Kurt Stork hated his last job.
“I was around dead animals, packing houses and formaldehyde and I did not like it,” he says. “I wanted to get into an industry I liked.”
Instead of getting another dead-end job, Stork says he went back to school to learn welding.
Turns out, he is not the only one wanting a career change.
“I knew I was interested in welding. I didn't know what aspect of it, but I knew it would be a good start to learn as much as I can,” says Joseph Thiem.
Last fall, both students enrolled in the welding program at Metropolitan Community College.
Months later, they also landed a job with one of the largest steel companies in town, Drake Williams.
“My instructor Chris, I knew he had worked here before,” Thiem says. “So I checked in with Drake and got a job as a material handler.”
As for Stork, he started off by welding beams together.
Not only are they going to school and getting paid to work in an industry they enjoy, the company will reimburse them on their tuition once they graduate.
“Paycheck has been better,” Stork says. “Work has been [more fun] and been learning a lot and really taking the knowledge I learn from school to work – and from what I've learned from work to school.”
The concept of reimbursement for college expenses is not new, but there is a reason why companies like Drake Williams Steel go the extra mile in their partnership with MCC. The unemployment rate in Nebraska is the third lowest in the nation.

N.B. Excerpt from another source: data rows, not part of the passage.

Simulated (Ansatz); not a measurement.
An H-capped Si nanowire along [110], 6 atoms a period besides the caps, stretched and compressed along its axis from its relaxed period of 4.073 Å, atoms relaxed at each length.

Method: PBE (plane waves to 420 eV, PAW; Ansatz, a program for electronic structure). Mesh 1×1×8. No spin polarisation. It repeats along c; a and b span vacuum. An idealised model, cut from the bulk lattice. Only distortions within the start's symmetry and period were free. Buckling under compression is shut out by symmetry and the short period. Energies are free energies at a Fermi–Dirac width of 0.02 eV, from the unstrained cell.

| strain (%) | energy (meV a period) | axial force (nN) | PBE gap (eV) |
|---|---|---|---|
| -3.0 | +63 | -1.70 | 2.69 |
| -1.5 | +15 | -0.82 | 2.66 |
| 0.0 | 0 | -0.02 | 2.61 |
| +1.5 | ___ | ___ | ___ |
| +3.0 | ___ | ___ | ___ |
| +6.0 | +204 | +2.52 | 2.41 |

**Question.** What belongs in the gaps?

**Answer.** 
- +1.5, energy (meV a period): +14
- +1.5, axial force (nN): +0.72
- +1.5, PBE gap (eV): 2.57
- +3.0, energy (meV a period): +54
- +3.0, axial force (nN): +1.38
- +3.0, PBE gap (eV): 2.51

For some industries, there are simply too many job openings.
I get calls every day from companies, says Chris Beaty, a welding instructor at the college.
“Quite a few different companies call and say, 'Hey, do you have a student who would be good to start with us whether it'd be handling material or some of the other jobs that don't require welding?' That they get familiar with the shop,” Beaty says.
When it comes to the shortage of workers for in-demand jobs, Support Services Director Jon Eden of the steel company claims the partnership gives them the upper hand when searching for qualified candidates.
“I'd like to think we're at a better advantage. We're absolutely at a better advantage had we done nothing,” Eden says.
While it is a gain for the employers, MCC can also say its graduates land jobs successfully whether it is in the travel industry, interior design or information technology.
Stork says the partnership between the college and industries also bring awareness to careers some may have not entertained.
“There's not a lot of people in this industry it seems like anymore. It seems like its dying but it’s needed still. We’re always going to need buildings and bridges.”